Both Ways

January 13, 2006

We simply can’t have it both ways.

We can be a community of motorists who take our own 3,500-pound, six-foot-by-sixteen-foot shipping container with us virtually everywhere we go…

…or become a community of walkers, bicyclists, and public transit users who live where these modes are viable and practical.

We can be a nation of consumers who comprise five percent of the human race but devour twenty-five percent of the world’s resources…

…or become a nation of citizens who return to the virtues of thrift and conservation, personal responsibility and self-restraint.

We can be a world of depletion and inequity and strife…

…or become a world that is sustainable and just.

Why can’t we have it all? Because of (1) basic geometry; (2) basic laws of physics; and (3) basic human nature. Our planet simply does not have enough arable land, resources, or ecosystem capacity to support six billion people who live the “non-negotiable” American Way of Life. The 0.3 billion of us who appropriate the lion’s share for ourselves aren’t going to get away with it much longer.
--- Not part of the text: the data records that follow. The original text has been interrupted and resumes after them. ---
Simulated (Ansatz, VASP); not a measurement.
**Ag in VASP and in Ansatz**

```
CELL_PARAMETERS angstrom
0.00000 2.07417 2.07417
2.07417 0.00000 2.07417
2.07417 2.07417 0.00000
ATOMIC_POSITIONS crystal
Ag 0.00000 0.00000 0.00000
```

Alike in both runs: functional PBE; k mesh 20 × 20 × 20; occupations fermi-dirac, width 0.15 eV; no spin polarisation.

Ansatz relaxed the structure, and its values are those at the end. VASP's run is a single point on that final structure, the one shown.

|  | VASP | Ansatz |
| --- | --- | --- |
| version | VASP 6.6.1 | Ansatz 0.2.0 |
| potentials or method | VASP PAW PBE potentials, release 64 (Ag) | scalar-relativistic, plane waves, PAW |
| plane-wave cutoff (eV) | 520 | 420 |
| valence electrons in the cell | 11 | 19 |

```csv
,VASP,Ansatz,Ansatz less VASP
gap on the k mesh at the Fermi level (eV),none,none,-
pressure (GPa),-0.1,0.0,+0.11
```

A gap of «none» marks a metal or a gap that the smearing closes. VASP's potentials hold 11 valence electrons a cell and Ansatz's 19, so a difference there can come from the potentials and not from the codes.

(1) Your vehicle takes up a lot more space than your body. When you get in your car instead of walking or bicycling or using public transit, you demand a lot more lifeless pavement – about two thousand square feet of personal dead space around you wherever you drive, and at least three hundred square feet of asphalt everywhere you park. Your car is like a Pac-Man, gobbling green dots of living planet. We are running out of green dots.

(2) Your vehicle consumes much more energy than you would use to walk or bicycle or share public transit. Have you ever tried to push almost two tons of dead weight at fifty-five miles per hour? That’s your car, and making it go means gulping energy from a hose instead of sipping from a straw. So don’t get your hopes up about “green” vehicles; they will still require far more nuclear plants or horizon-dominating wind turbine farms or vast acreages of biofuel crops than walking and bicycling and public transit would.

(3) When we – the richest and most powerful people on Earth – ignore and bully and hoard for too long, the poor and weak will always strike back. Avarice, dissipation, and vanity will always destroy us from within.

None of this is rocket science. The fundamental problem is our unrestrained, rashly excessive use of private motor vehicles. There is no sugarcoating it, no “green”-washing it, no making it easy to swallow for a nation of automobile addicts. A smooth and undemanding progression from a material-growth-obsessed economy to a resource-frugal, sustainable one is pure fantasy. The transformation will be wrenching, and the longer we delay the worse it will become. God help us should it be natural laws or angry men who ultimately force us to change. God forgive us if our children inherit the burden.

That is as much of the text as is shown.